Mitchell’s absence carries more weight because he was not merely filling a small role. The second-year guard had started in place of Jalen Williams seven times through the first three rounds, giving Oklahoma City a steady two-way option while Williams dealt with left hamstring soreness and injury management. With Williams listed questionable for Game 4 as well, the Thunder entered the night with pressure building on the same part of the roster that has helped stabilize the postseason run.

The timing also matters because Mitchell’s injury did not appear to be a one-play problem. It was reported to have started late in Game 2 and worsened again in Game 3, when he logged about 17 minutes before leaving after a hard collision in the third quarter. That sequence came during a physical stretch that also included a foul on Stephon Castle, followed by a confrontation with Devin Vassell that drew technical attention and added to the edge of the game.

For Oklahoma City, this is where playoff depth shifts from a nice advantage to a risk-management problem. A calf or soleus strain can limit burst, change of direction and the ability to absorb contact, making caution standard in late May when the pace of a series tightens and every possession gets heavier. If Mitchell cannot play, Oklahoma City may have to ask more of its starters, shorten the bench or redistribute defensive responsibilities to wings and backup guards.

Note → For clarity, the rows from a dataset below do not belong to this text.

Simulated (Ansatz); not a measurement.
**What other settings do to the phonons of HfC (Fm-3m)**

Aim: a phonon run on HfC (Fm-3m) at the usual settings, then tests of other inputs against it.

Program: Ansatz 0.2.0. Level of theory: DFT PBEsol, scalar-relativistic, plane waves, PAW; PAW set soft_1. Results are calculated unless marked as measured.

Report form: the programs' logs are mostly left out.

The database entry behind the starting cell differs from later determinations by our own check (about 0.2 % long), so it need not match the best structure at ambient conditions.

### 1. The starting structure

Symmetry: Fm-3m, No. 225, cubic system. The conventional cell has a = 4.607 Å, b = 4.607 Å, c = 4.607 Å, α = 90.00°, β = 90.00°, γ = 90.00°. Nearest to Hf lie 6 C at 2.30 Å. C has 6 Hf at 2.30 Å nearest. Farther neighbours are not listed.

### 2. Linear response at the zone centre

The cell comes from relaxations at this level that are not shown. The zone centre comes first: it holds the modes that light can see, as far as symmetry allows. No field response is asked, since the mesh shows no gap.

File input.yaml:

Ajay Mitchell — Wikimedia Commons
Daiei Onoguchi via Wikimedia Commons (CC BY 4.0)

That makes the broader injury picture more important than any single tactical adjustment. Oklahoma City’s reserves outscored San Antonio’s bench 76-23 in Game 3, a lopsided margin that showed how much the Thunder’s second unit had been driving the series. If Mitchell sits and Williams remains limited or unavailable, the Thunder’s margin for error shrinks fast, and the outcome could depend less on scheme than on which team can survive the injury grind with enough functional depth to keep pressure on the floor.